LENDING giant Royal Bank of Scotland has confirmed it will lose its Scottish name after 300 years in business.
The bank will formally change its name to NatWest Group on July 22 as it looks to shift away from the brand that was bailed out in the financial crisis.
The move comes after new boss Alison Rose unveiled the name change in February as part of her new strategy soon after taking on the top job last autumn.
It sees the group move away from a brand that was tarnished by its mammoth £45.5 billion state bailout in 2008.
Bank branches will continue to trade as RBS and the name will still be heavily associated with the business.
But investors and advisers will now know the listed entity as NatWest Group – changing a name that has been in place since the bank's foundation in 1727.
RBS said a further announcement will be made once it officially changes its name.
At the time of revealing the name change earlier this year, chairman Howard Davies explained: "As the bank has evolved from the financial crisis and the bailout, we have focused on the NatWest brand.
"We have exited a lot of the international business which were not profitable. That was branded RBS and that's gone.

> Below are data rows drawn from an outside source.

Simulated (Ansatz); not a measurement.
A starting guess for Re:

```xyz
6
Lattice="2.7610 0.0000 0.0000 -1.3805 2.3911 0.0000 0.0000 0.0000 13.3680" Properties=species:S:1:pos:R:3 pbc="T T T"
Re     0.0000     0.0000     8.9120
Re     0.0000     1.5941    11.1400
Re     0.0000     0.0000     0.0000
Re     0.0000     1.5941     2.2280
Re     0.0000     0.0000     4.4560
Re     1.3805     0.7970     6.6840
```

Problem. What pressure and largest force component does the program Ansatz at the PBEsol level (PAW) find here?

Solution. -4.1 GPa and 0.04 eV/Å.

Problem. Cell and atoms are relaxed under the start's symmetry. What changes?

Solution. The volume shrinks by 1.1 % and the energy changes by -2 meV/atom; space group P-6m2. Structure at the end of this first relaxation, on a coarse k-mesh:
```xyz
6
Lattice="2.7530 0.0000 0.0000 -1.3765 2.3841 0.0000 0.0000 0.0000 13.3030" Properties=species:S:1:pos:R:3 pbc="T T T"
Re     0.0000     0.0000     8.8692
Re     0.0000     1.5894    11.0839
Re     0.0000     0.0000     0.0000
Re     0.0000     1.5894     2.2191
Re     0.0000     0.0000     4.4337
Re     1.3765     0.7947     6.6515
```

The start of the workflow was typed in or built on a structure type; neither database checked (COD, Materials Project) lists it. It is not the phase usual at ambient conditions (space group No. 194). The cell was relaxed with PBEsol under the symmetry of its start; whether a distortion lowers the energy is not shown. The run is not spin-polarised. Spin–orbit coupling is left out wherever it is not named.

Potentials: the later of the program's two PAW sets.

"It really makes no sense for us to continue to be called RBS. It was designed for a global group of brands, which we no longer are."
RBS – which is still majority-owned by the taxpayer more than a decade since the financial crisis – became one of the biggest banks in the world through an aggressive acquisition trail.
But this unravelled in the financial crisis when it was forced to turn to the UK Government for bailout cash to avoid collapse and it has since shed much of its international operations and once mighty investment banking arm.